TRENTON – Canaan Land Ministries will not be able to open a one-year Bible training centre, following a vote by council on Tuesday night.
Council unanimously voted in favour of amending the land use bylaw in the Main Street Commercial Zone during the second reading on Tuesday, meaning buildings in that section are not able to run dormitories or other overnight accommodations.
“We’ve listened to the concerns of the residents,” Mayor Glen MacKinnon said following the vote.
Canaan Land Ministries, an Alabama-based organization, had planned to have four male students and a supervisor stay in the building on Pleasant Street. During their stay, they would be under a strict regimen. The idea of the program is to help men turn their lives around through faith.
Daybreak Prison Ministries owns the building, and can still use it for another purpose.
Residents voiced several concerns including safety, discrimination, and property values in the town at two public meetings.
“When you ask for the opinions, you should expect to get the opinion,” MacKinnon said after the meeting, explaining he was appreciative that residents told him and other councillors their thoughts.
He said it was clear after the second meeting what the public wanted and, as councillors, they’re there to respect that.
“It’s their town.”
Elizabeth Robson was one of the first to oppose the building’s intended use, she said at the end of the meeting.
“I’d like to thank you. It makes me feel better to know it’s not going to happen.”
Gerard Veldhoven also spoke following the decision, stating that he was happy with the results.

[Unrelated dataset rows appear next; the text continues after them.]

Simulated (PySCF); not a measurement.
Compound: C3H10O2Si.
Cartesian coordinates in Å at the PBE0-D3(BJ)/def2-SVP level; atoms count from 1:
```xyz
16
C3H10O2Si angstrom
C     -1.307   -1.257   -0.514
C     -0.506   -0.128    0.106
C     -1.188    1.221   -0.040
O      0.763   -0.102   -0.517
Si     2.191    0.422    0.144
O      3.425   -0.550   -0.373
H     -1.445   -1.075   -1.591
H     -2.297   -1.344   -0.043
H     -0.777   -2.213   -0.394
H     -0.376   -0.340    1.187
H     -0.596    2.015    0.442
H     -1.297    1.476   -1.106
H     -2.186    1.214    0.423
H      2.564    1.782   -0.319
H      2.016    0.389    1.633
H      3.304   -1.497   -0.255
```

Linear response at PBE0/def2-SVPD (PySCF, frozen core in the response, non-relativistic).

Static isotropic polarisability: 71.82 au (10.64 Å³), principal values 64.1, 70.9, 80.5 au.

He expressed in a column and a letter to the editor in The News that he was worried about the fact that the Canaan Land doesn’t accept homosexual men into its program, calling it a “huge step back for equal treatment for the LGBT community in Pictou County and beyond.”
Joshua Gober, the intended director of the program, said the reasoning behind their screening is due to a lack of specialization in certain areas.